Question

An electron is accelerated through an electric potential to a kinetic energy of \(18.6 \mathrm{keV}\). What is its characteristic wavelength? [Hint: Recall that the kinetic energy of a moving object is \(E=\frac{1}{2} m v^{2},\) where \(m\) is the mass of the object and \(\nu\) is the speed of the object.]

Short answer

The characteristic wavelength of the electron is approximately \(2.428 \times 10^{-11}\) meters.

Step-by-step solution

Convert kinetic energy to SI units

The given kinetic energy is in keV, so first, we have to convert it into SI units (Joules). To do this, we use the conversion factor 1 eV = 1.6 x 10^{-19} J. \(18.6 \,\text{keV} = 18.6 \times 10^3 \,\text{eV}\) So, E = 18.6 x 10^3 eV x (1.6 x 10^{-19} J/eV) = 2.976 x 10^{-15} J

Use the given relation E = (1/2)mv^2

Now, we have the electron's kinetic energy in Joules. Next, we'll use the given relation E = (1/2)mv^2 and rearrange it to solve for the velocity (v). The mass of an electron (m) is 9.11 x 10^{-31} kg. \(v = \sqrt{\frac{2E}{m}} = \sqrt{\frac{2 \times 2.976 \times 10^{-15}\,\text{J}}{9.11 \times 10^{-31}\,\text{kg}}}\) Calculating the value for v, we get: \(v = 2.586 \times 10^7\,\text{m/s}\)

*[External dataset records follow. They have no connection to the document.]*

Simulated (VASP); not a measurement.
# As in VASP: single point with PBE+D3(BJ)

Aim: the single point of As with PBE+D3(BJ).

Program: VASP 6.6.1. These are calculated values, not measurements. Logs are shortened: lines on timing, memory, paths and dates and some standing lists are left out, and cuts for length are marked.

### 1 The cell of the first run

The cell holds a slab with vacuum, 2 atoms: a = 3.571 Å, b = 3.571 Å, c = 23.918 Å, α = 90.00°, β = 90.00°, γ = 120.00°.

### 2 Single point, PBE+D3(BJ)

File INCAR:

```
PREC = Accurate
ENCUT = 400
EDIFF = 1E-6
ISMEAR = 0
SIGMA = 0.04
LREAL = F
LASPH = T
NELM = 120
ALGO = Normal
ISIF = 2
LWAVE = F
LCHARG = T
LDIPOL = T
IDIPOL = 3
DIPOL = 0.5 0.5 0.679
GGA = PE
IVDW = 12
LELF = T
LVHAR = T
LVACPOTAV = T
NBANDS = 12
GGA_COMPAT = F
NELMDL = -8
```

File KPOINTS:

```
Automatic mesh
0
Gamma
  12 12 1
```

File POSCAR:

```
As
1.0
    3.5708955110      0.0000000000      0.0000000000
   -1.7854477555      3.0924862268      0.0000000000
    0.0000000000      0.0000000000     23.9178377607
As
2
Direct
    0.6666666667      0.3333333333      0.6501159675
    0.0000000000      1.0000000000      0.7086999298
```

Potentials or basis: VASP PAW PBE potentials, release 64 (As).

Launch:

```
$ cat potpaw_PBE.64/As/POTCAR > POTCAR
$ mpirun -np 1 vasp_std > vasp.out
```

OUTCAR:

Apply the de Broglie wavelength formula

Now that we have the velocity of the electron, we can use the de Broglie wavelength formula to find its characteristic wavelength. The de Broglie wavelength formula is given as: \(\lambda = \frac{h}{m v}\) where h is the Planck's constant (6.626 x 10^{-34} Js), m is the mass of the electron (9.11 x 10^{-31} kg), and v is the velocity we calculated in step 2. Plugging in the values, we get: \(\lambda = \frac{6.626 \times 10^{-34}\,\text{Js}}{(9.11 \times 10^{-31}\,\text{kg}) \times (2.586 \times 10^7\,\text{m/s})}\) Calculating the value for λ, we get: \(\lambda = 2.428 \times 10^{-11}\,\text{m}\) Hence, the characteristic wavelength of the electron is approximately \(2.428 \times 10^{-11}\) meters.

Key concepts

Kinetic Energy

Kinetic energy is an essential concept in physics that describes the energy an object has due to its motion. When it comes to electrons, or other particles, kinetic energy is important because it influences their behavior in different environments. In general, the kinetic energy ( \(E\)) for any moving object can be calculated using the formula:
\[ E = \frac{1}{2} m v^2 \]where \(m\) is the mass, and \(v\) is the velocity of the object. Understanding how to calculate this helps us determine how fast an electron is moving when its kinetic energy is known.

• Kinetic energy depends on mass and velocity.
• Electrons have a small mass, but when accelerated by electric potential, they can reach high velocities.
• To find the velocity of an electron when its kinetic energy is given, we need to rearrange the kinetic energy formula.

Being able to switch between kinetic energy and velocity calculations is key when studying particles like electrons.

Planck's Constant

Planck's constant is one of the most fundamental constants in quantum mechanics. It symbolically represents the link between the wave characteristics and particle nature of matter. The constant is denoted as \( h \) and is approximately equal to \( 6.626 \times 10^{-34} \text{ Js} \).
Planck's constant is a crucial part of the de Broglie wavelength formula, which links the momentum of a particle to its wavelength. This formula is essential for understanding phenomena at the quantum level, particularly when it comes to analyzing very small particles like electrons. De Broglie proposed that particles exhibit wave-like properties, and their wavelength \( \lambda \) is given by:
\[ \lambda = \frac{h}{mv} \] where \( m \) is mass and \( v \) is velocity.

• Planck's constant plays a pivotal role in quantum physics.
• It's used to calculate the characteristic wavelength of particles.
• This constant underscores the duality of wave-particle behavior in quantum mechanics.

Knowing how to use Planck's constant in such formulas helps students bridge classical and modern physics.

Electron Velocity

Electron velocity is crucial for understanding various properties of electrons in physics. The velocity of an electron is influenced by its kinetic energy, as demonstrated with the earlier formula:
\( v = \sqrt{\frac{2E}{m}} \)
Given the specific kinetic energy and using the mass of an electron, we can calculate how fast an electron moves. This is particularly helpful when transitioning from classical physics to quantum physics, where electron behavior doesn't always align with everyday intuition.

• The velocity of an electron is typically very high due to its small mass.
• Knowing this velocity is key in determining its de Broglie wavelength.
• This velocity provides insight into how electrons interact in different fields, impacting potential applications in technologies.

Understanding electron velocity is beneficial for visualizing and predicting the behavior of particles in different physical scenarios.